Yesterday Ben Mutzabaugh, in his “In the Sky” blog at USA Today wrote about an incident involving a small child and her parents. Apparently all three were traveling on an AirTran flight. Only one problem. Said child, age 3, refused to stop screaming.
Here’s the text of the blog entry:
AirTran is defending its decision to remove a family from one of its flights after a 3-year-old girl’s parents could not calm her temper tantrum. “After the family boarded an AirTran plane in Fort Myers on Jan. 14 for a flight to Boston, the child became temperamental and refused to take her seat,” the Orlando Sentinel writes in its account of the incident. The girl “was climbing under the seat and hitting the parents and wouldn’t get in her seat,” AirTran spokeswoman Judy Graham-Weaver adds to The News-Press of Fort Myers. Her parents insisted that they could have calmed the girl if they had just been given a little more time. “We weren’t given an opportunity to hold her, console her or anything,” mother Julie Kulesza tells The Associated Press. By federal law, children older than 2 must sit in a seat secured with a seat belt in order for a plane to be cleared for takeoff, according to the Sentinel.
“The flight was already delayed 15 minutes and in fairness to the other 112 passengers on the plane, the crew made an operational decision to remove the family,” Graham-Weaver says. The family was refunded their ticket price. The family also was offered free round-trip tickets to anywhere the AirTran flies, which the New-Press says was declined. ABC News quotes the family as saying the flight’s passengers were more sympathetic than the crew, though no other passengers were interviewed for the story. The girl’s grandfather acknowledged that “nobody wants to sit on a plane with a crying child,” but adds “your first attempt should be to remedy the situation before you take a drastic action, and that wasn’t done.” He adds: “My granddaughter is 3. Kids are kids.” Says AirTran’s Graham-Weaver: “We have an obligation to the other passengers to move the plane.”
This story has generated a fair number of emails to me this week, and has become a hot topic on more than one aviation-related email list to which I belong.
So — my question to you this morning is this.
Did AirTran make the right move in this case? Or, if not, what should they have done?
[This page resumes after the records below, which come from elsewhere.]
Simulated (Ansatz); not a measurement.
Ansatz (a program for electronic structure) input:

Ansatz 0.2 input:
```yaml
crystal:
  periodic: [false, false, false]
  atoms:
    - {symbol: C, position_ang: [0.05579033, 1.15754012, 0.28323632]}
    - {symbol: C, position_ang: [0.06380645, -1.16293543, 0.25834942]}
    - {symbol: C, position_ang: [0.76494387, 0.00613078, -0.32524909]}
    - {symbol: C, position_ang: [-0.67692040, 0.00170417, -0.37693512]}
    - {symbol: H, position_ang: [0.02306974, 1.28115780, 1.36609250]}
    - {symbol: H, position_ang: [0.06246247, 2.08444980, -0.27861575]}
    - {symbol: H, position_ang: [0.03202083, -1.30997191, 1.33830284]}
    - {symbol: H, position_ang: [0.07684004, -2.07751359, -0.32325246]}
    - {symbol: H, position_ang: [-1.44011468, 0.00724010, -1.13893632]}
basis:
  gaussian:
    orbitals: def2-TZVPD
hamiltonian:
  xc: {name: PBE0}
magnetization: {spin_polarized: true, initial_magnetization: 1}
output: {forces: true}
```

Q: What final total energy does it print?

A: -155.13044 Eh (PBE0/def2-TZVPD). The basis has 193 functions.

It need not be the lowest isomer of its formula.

My opinion? I think they did the right thing. However, I’m not sure they went about it in the right way. (Then again, none of us were there and we’re relying on a number of press reports for the info as to how things went down.)
The unfortunate side effect for AirTran is I know if I had a small child and was getting ready to fly, I might think twice before I booked a flight on the airline.